Denis Clarke-Hall
Denis Lucian Clarke-Hall, FRIBA (4 July 1910 - 31 July 2006) was an architect who pioneered new standards in post-war school design. He served as President of the Architectural Association (AA) 1958-59 and as Chairman of the Architects' Registration Council of the United Kingdom between 1963-64.
Born in Essex in 1910, he was the son of Sir William Clarke-Hall and Edna Clarke-Hall (née Waugh). His father was a magistrate, who with the barrister Benjamin Waugh, founded the National Society for the Prevention of Cruelty to Children (NSPCC). His mother was a renowned artist, often using her two sons as her subjects.

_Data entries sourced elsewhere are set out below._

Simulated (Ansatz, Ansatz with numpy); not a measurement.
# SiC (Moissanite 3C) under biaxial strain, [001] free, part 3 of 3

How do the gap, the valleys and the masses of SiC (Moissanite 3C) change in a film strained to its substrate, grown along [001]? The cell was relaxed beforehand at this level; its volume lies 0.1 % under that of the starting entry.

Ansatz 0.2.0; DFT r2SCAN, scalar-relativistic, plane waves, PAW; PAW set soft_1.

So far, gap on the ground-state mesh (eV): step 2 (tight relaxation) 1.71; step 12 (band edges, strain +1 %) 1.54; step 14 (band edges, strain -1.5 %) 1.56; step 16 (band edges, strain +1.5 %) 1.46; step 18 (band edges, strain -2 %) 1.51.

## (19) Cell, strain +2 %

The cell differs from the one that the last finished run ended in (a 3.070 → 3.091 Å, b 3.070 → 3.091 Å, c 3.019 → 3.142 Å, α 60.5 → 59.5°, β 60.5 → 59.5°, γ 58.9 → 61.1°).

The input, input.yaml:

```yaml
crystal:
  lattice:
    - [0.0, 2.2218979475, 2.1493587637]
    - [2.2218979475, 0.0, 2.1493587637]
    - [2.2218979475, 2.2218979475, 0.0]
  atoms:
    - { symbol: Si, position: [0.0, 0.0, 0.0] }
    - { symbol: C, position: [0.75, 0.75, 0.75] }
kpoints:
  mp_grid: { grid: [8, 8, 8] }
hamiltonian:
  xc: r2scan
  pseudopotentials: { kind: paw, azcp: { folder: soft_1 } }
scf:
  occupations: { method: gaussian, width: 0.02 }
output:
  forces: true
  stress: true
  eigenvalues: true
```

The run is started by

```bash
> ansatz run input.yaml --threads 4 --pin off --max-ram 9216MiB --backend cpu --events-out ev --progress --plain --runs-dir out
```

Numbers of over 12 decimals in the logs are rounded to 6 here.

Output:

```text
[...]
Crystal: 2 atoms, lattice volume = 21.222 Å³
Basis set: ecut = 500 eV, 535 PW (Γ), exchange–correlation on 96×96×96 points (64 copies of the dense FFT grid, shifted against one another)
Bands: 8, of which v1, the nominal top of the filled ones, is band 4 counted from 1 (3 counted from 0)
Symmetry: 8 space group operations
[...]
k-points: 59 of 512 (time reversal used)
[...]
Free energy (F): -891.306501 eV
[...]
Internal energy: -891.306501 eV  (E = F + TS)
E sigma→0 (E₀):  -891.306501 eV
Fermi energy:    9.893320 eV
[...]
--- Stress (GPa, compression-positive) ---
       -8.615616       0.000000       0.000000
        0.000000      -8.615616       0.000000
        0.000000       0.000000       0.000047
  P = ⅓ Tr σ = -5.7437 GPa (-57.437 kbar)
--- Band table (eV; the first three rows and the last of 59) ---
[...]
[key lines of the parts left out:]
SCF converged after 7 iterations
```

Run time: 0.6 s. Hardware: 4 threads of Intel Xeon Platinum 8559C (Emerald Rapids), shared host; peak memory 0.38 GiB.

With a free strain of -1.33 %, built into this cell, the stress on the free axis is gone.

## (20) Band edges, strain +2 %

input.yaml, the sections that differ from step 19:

He was educated at Bedales School and King's College London (only to find the course disappointing and to leave after a year). His father sent him to the newly opened National Institute of Industrial Psychology, which recommended architecture as appropriate to his mix of scientific and woodworking skills. So, in 1930 he began his architectural studies at the Architectural Association, which was to become the most progressive architecture school in Britain by 1940 but which in 1930 was still largely traditional. His final-year dissertation at the AA was on the uses and applications of concrete, when he was advised by the engineer Ove Arup, then a studio tutor.
On leaving the AA in 1936, he went to work for Clive Entwistle, who introduced him to the Modern Architectural Research Group (MARS) - the vanguard of British modernism. In 1937, having just qualified as an architect, he won a competition sponsored by the progressive News Chronicle for an ideal secondary school. This was well in advance of the reforms in the 1940s that made secondary education universal. For his competition submission, he spent six weeks researching classroom design, including angles of view, lighting and heating, with Ove Arup advising him on the structure. The News Chronicle design was entirely drawn from first principles and the competition win secured his career as a specialist schools' architect.
He was commissioned by the Education Officer for the North Riding of Yorkshire to realise a version of his design as the Richmond Girls' High School (now the sixth form centre of Richmond School). It was a rare example of the 1930s Modern Movement in northern England. The design combined load-bearing walls of local stone with concrete construction, realising a synthesis of modern and traditional elements that marked a distinctive progression for British architecture. The school was completed in 1940, its windows arriving miraculously from Switzerland and with stacking furniture designed by Alvar Aalto.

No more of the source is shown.